When confronted with the skeptics and the ignorant, those who identified Pagans and Wiccans as evil black hearted magicians or sorcerers in the employ, knowing or unknowingly, of “the Devil”, I admit to a perverse satisfaction in their reaction. I felt oh so superior to them and what I saw, correctly in many cases, as their superstition and hypocrisy.

All things change and evolve over time. I am no different in this regard. I like to think of it as the wisdom that comes with growth, experience, and maturity.

Some things, unfortunately, seem almost to never change for the better.

Disclaimer-

American taxpayers have a perfect right to criticize the policies, both internal and external, of those foreign nations said taxpayers subsidize in any way-this is especially true of those nations whose defense we subsidize-such as Europe, Japan, and, yes, Israel.

Of course, American taxpayers are often divided, finding themselves in stark disagreement when it comes to the policies of many of these countries. This is especially true of Israel, it would seem.

Therefore, when such Wiccan luminaries as Starhawk offer criticism of the nation of Israel, she is merely doing what many other American citizens have done and have a perfect right to do. However, there is legitimate criticism, and there is crossing the line. Many Israeli critics cross that line often-figuratively and literally.

Starhawk has joined their ranks. The fact that she might feel, as a person of Jewish ancestry, that she has a compelling reason and right, and even a responsibility to do so, changes nothing.

Starhawk is a member, or at least a supporter, of the International Solidarity Movement. These people have in the past acted as human shields against Israeli operations in Palestinian territories. They claim to be acting in the defense of innocent Palestinians (I refrain from putting quotation marks around the phrase in the hopes there are at least a few).

It is hard to take that claim with more than a grain of salt when I remember how people such as this once acted in such a manner in defense of Yasser Arafat, who, whatever you might think of him, can hardly be called innocent. In fact, both Hamas and the rival Palestinian group Fatah typically use them as pawns. They are in fact little more than propaganda props to these thugs, and when women like Rachel Corrie end up dead-and that is always a real possibility in situations like this-in all likelihood there is little that could possibly please them more. One of the few things they might find more satisfying is when a few hundred of their own people end up dying because of an Israeli counter-attack on them within their positions in Palestinian residential neighborhoods.

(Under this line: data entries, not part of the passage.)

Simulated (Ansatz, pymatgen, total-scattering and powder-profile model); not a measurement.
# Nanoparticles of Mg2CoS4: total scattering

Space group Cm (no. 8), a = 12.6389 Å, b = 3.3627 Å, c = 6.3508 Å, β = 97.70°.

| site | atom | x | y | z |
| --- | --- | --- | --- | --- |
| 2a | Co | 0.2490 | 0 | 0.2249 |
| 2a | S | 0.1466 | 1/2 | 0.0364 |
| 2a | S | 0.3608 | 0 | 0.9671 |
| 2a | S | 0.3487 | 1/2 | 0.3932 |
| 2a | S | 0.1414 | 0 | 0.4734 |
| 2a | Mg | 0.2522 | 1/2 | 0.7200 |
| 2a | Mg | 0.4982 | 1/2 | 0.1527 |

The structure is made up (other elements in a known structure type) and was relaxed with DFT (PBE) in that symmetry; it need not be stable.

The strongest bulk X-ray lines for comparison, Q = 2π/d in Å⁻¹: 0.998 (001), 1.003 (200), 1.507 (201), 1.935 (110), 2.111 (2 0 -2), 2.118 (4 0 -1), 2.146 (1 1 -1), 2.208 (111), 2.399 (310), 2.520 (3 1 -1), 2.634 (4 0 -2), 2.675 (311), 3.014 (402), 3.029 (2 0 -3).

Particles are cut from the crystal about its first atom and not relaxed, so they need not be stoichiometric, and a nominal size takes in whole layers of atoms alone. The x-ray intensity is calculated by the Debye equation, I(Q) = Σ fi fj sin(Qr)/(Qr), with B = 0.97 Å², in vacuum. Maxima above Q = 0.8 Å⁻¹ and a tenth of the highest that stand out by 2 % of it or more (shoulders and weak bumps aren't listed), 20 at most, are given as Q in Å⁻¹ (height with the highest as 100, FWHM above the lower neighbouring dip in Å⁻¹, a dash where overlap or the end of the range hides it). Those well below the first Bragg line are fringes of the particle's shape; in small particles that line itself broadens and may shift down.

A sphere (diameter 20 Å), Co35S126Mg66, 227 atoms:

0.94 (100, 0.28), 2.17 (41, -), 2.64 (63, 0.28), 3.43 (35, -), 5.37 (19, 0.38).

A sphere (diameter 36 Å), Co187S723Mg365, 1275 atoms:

It would be much easier to take Starhawk and her peers seriously were they to make a point of standing around Israeli pizzerias and bus stops with signs saying things like “I Too Might Be a Victim of a Palestinian Suicide Bomber”.

Of course, that now is unnecessary. Such bombings seem now a thing of the past. Perhaps that is why the ISM is so devoted to forcing the Israelis to dismantle the fence now separating them from the Palestinians of the West Bank Perhaps that is why they insist on the Palestinian right of return. Maybe if all those things happened, the ISM would be at the vanguard of protesting such atrocities when they inevitably resumed.

On the other hand, probably not. The ISM, and others like them, cannot be taken seriously as honest critics of Israeli-US policies. That is because their movement is entirely political. True, it is based on legitimate criticisms of those policies, but the agenda obviously moves much deeper than that. It, like most alleged “peace” organizations, seem to be concerned with considerably more than changing US foreign policy. I am very much afraid it is also about more-much more-than merely standing up for the beleaguered Palestinian people. All of that is a facade, mere window dressing for the ultimate goal of removing capitalist influence and ushering in a socialist internationalist system with little if any regard for currently recognized national borders. International policy is not the problem to the way of thinking of most of these groups. The established international facets of the US government is in fact to them an opportunity-the world as an oyster is a more than appropriate cliché.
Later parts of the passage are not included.